Time check: 10.30pm. I am all prepped for a very important phone interview. Admittedly, I am slightly nervous. But there’s no reason why I shouldn’t be. I am about to speak to one of fashion’s most powerful women – Grace Coddington. In her 48 years at British and American Vogue, the legendary creative director has captivated the fashion set with her highly memorable editorials, which are so romantic they are often referred to as works of art. “Grace Coddington’s office!” chirps her assistant on the other end of the line. And before I know it, the Grace says “hi”.
For her first big project since stepping down as Vogue’s full-time creative director, Coddington has teamed up with Tiffany & Co. to produce its Fall 2016 campaign entitled Legendary Style. Over the next 30 minutes, she reveals her fondest memory of the New York jeweller (and why its signature robin’s-egg blue box gets her excited); why she picked the women in the campaign (they include Lupita Nyong’o and Elle Fanning); and how she translated the not-so-modern word “legend” into the most modern way possible.
What is your earliest memory of Tiffany & Co.?
Probably Breakfast at Tiffany’s. I think it was that movie which brought Tiffany & Co. to a lot of people’s attention. I cannot remember when it came out, but I remember watching it and saying to myself, “God, this is just like a dream. This is New York.” And at that time I was still living in England, so the movie conjured the romantic possibility of being that girl, going into Tiffany & Co. and buying a piece of jewellery. But, honestly, I don’t think she actually spent any money there.”

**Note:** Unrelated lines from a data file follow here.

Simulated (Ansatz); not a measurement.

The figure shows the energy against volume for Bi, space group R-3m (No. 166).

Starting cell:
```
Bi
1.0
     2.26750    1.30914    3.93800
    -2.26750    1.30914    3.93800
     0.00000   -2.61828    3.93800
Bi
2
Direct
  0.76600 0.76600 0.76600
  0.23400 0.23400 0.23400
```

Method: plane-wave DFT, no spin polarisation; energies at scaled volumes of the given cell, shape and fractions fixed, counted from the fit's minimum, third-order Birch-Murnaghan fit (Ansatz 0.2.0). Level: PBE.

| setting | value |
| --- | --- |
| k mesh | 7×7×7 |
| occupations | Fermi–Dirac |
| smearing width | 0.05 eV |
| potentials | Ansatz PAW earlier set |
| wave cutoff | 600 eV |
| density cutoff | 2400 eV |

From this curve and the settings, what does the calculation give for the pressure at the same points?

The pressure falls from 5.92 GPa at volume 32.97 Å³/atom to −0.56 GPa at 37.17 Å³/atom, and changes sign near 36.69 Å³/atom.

You’ve spoken very fondly about its blue box.
That box has so much meaning for so many people. When you see it, you assume, almost naturally, that there is something gorgeous inside. You are immediately excited. Also, that blue is so compelling.
How did you approach this partnership?
I think we were both testing each other out. You know, to see if we liked each other. It wasn’t a done deal when I stepped through the door. There is a woman named Toni Lakis, who is Tiffany & Co.’s global creative director. We had a cup of tea at the brand’s Fifth Avenue flagship in New York and we bonded almost immediately. I knew we could do something really good together. I like to have a relationship with the people whom I work with. I don’t want to just do my thing and walk away.
What was your role?
I brought ideas from all sides: the casting, the photographer, the photography, the layout and even the general feel of the campaign. I was looking at it with a fresh pair of eyes. Developing a campaign was not something that I’ve done twice a year for 10 years. In fact, this was my first project outside working for Vogue. It was pretty exciting and I needed to know how much I could push Tiffany & Co. to believe in what I believed in. They were extremely receptive and we spent a lot of time discussing who the girls in the campaign were going to be, or whether we would shoot them outside or in a studio. It was my idea to take it into the studio as I wanted this to be different from the brand’s previous campaigns which, generally, were shot outside.
Did you feel extra pressure being the first external creative director which Tiffany & Co. has worked with?
I always feel pressure taking on a project, be it one from Vogue or not. I take it very seriously. It doesn’t matter to me if the brand has worked with an outsider before. I feel really complimented that Tiffany & Co. chose me but I don’t think that adds any extra pressure. I am only interested in doing the job. I am not interested in being the first.
What was your challenge?
To translate words which aren’t normally modern in a modern way. The theme – Legendary Style – was decided by Tiffany & Co. I chose to define those words in the girls we photographed. The girls whom I chose – Lupita Nyong’o, Elle Fanning, Christy Turlington and Natalie Westling – are very classy, and that is a must because we are dealing with a company that is very sophisticated. They also have a modern point of view and are really good at what they do. I was also looking for a certain inner beauty. I try not to work with actresses too often but in this case, I thought it would be interesting as Tiffany & Co. hasn’t worked too often with celebrities, apart from dressing them for the red carpet. Each of them is interesting individually and, as a group, I think they are very interesting as well.
How important is it for a brand to work with actresses today?
I think it is very important because people respond to celebrities. That is why you see, on the cover of every magazine, actresses and not models. (I was a model and I think that is a shame!)